Friday, May 11, 2012

Breast Politics



Unless you've been living under a rock this past week, it's unlikely you missed the controversial cover of Time magazine with a mother breastfeeding her almost four year old son. Check out the story at The Age here. The story was widely disseminated by news sites within hours and created the quite predictable media storm I imagine it was expressly created to do.

Before writing this post I was thinking that Grumet must be either astoundingly naive or strategically attention seeking and courting controversy. Further follow-up interviews with her suggest the latter.

I find this cover offensive, but not in the way you might immediately assume. I find it offensive because rather than promoting breastfeeding, it is creating controversy and strife. While I personally wouldn't breastfeed my child at three years old, I'm not against others doing so. It seems to me to be an overtly sexual image, and has been constructed to shock. Combined with it's confrontational headline, "Are You Mom Enough" the whole cover has quite an alarming effect on the reader. Let me explain further. In the context of magazines, and the visual language we understand in our western culture, we have come to expect highly sexual and sexualised images on magazine covers, particularly of women. All of these facts must be considered when 'reading' this image. Grumet is a young, slender attractive woman. She stands in a provocative way and stares into the camera wanting to be looked at. So far nothing unusual for a magazine cover. The child standing on a chair latched onto her breast is where it gets weird.

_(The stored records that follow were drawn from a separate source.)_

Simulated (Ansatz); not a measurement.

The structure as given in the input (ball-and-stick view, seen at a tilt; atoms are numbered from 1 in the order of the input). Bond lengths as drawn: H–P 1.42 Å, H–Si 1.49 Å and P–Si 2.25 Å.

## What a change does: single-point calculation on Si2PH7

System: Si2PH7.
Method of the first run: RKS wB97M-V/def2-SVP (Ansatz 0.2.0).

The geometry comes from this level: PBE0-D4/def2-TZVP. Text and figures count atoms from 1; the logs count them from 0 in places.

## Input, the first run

I think in the photographers mind he was perhaps trying to highlight the many facets of womanhood and the expectations on women. Women are supposed to be attractive, sexy, confident, slim, and at the same time feminine, demure, motherly, nurturing. Can we be both at the same time?

But ultimately I think this cover - and the story - pits women and mothers against each other, using breastfeeding as the weapon. And that's what I find most offensive about this cover. Using breastfeeding - which is so profound, challenging, and important - to tear each other down is wrong. It's cheap and base.

1 comment:

Unknown said...

Well said! Why choose THIS woman to personify mothers? Hitting women on two fronts - you're not good enough in how you look, OR what you choose to do. I don't mind creating controversy for the sake of a healthy debate usually, but we've all been through the cogs of this debate before and you're right, it only tears down, never builds up and makes us better.